I have found some libraries or web services in PHP that does the job. The problem is that the conversion is done when the page is fully loaded, I would like to convert the page to PDF after some content dynamically added via AJAX in onload event.

Thank you very much, Omar

+4  A: 

When you add content with AJAX, that's only happening on the client's machine, so the server-side PHP conversion code will not work with it. You'll need to come up with a server-side method of including the dynamic content if you want to do the PDF creation on the server.

Randy
+1  A: 

This is a client-side requirement due to the Ajax situation. If they're using a Mac they can simply save as PDF but otherwise you have little control over what they can do.

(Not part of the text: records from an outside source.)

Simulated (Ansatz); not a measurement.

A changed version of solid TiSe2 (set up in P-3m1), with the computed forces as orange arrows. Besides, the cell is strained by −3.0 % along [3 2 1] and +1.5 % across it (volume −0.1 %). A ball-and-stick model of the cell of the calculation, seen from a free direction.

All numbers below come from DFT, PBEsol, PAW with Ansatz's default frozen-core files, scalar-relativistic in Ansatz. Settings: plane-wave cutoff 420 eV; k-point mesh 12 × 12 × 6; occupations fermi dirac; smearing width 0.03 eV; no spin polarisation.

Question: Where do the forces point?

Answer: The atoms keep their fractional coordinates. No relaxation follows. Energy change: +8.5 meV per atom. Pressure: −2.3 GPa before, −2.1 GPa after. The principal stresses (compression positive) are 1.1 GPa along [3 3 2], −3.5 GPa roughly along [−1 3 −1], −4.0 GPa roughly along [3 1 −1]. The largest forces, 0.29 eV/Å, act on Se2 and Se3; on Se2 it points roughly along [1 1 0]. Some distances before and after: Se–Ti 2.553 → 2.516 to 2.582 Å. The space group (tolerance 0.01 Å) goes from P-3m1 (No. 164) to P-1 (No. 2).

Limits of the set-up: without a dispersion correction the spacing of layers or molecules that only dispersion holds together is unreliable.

What you can do however for a server-side implementation is keep a record of the page and all their AJAX requests since loading that page, and construct the HTML and PDF on the server from that record if it is requested. Of course this is not a simple task and quite overkill. You'd probably be better off having a different mechanism to create a server-side PDF report of a page other than turning HTML into PDF.

JeeBee
+2  A: 

You could possibly implement an AJAX call that sent the page content/state back to serverside, after the dynamic contens is added, where it could be rendered as a pdf. You might not need all the page, depending on where this "dynamic content" is going to go.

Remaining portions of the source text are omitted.